Issue 246, Friday 30 October 2009 - 12 Dhu al-Hijjah 1430
Editorial 2: Hate preacher Wilders allowed in UK
The controversial leader of the Freedom Party in the Netherlands, Geert Wilders, was allowed to preach his hatred of Islam and Muslims in the seat of mother of parliaments, the House of Lords earlier this month.
He said, “I have a problem with Islamic ideology, with Islamic culture. The more Islam we get in our society, the less freedom we will have.”
He justified his comparison of the Qur’an with Mein Kampf. “Don’t forget some people were very angry when I made the comparison between Mein Kampf and the Qur’an. I am not the first one to make that comparison. Winston Churchill and many others made that comparison.”

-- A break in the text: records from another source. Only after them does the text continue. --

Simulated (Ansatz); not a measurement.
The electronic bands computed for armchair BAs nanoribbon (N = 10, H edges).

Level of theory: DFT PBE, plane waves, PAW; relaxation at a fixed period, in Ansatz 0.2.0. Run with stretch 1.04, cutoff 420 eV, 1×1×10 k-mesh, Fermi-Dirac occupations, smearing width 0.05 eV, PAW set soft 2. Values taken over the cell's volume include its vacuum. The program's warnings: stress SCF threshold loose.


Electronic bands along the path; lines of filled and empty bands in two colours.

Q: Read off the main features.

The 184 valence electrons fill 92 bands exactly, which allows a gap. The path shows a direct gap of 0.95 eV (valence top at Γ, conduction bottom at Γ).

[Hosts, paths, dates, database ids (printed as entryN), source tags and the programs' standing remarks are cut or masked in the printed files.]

He proclaimed that his arrival in the UK was a “victory for freedom of speech” after an exclusion order was overturned by the Asylum and Immigration Tribunal. Wilders, who already faces prosecution in his home country for inciting hatred, took advantage of the Home Office delaying a decision whether to appeal against the lifting of the ban to attend a press conference in the House of Lords. On the one hand he claims he is for freedom of expression whilst on the other hand he has called for the banning of the Qur’an.
The Asylum and Immigration Tribunal ruled on October 13 that there was no evidence to suggest that the Dutch MP represented a real and serious threat to the “fundamental interest” of society. The judges were reported to have said that even if there had been evidence, it would still have been wrong to turn him away because in the event of any trouble the police would have been able to deal with it. “It was more important to allow free speech than to take restrictive action speculatively,” they said.
This contrasted with when immigrations officials turned Wilders back at Heathrow airport in February, when officials enforced a Home Office exclusion order imposed on the grounds that his views could stir up “inter-faith violence”.
He was in London at the invitation of UK Independence Party peer Lord Malcolm Pearson to discuss showing his film ‘Fitna’ in parliament, which accuses the Qur’an of inciting violence.
The right to freedom of speech is recognised under the Universal Declaration of Human Rights but it is not absolute in any country and is commonly subject to limitations, such as incitement to racial and religious hatred. In Britain, there are also prohibitions under the raft of terrorism legislation, including exclusion orders against ‘preachers of hate’.
The question must be asked whether allowing such divisive individuals and those like him who preaches hatred into the UK is conductive to the public good, especially given the media’s unhealthy obsession of given them provocative publicity. Either everyone should be permitted to enter and run the risks of sowing discord on British streets or there should be a level playing field of exclusions. The danger is in discriminating and setting a precedent to give unwarranted fiery oxygen to some under the guise of free speech.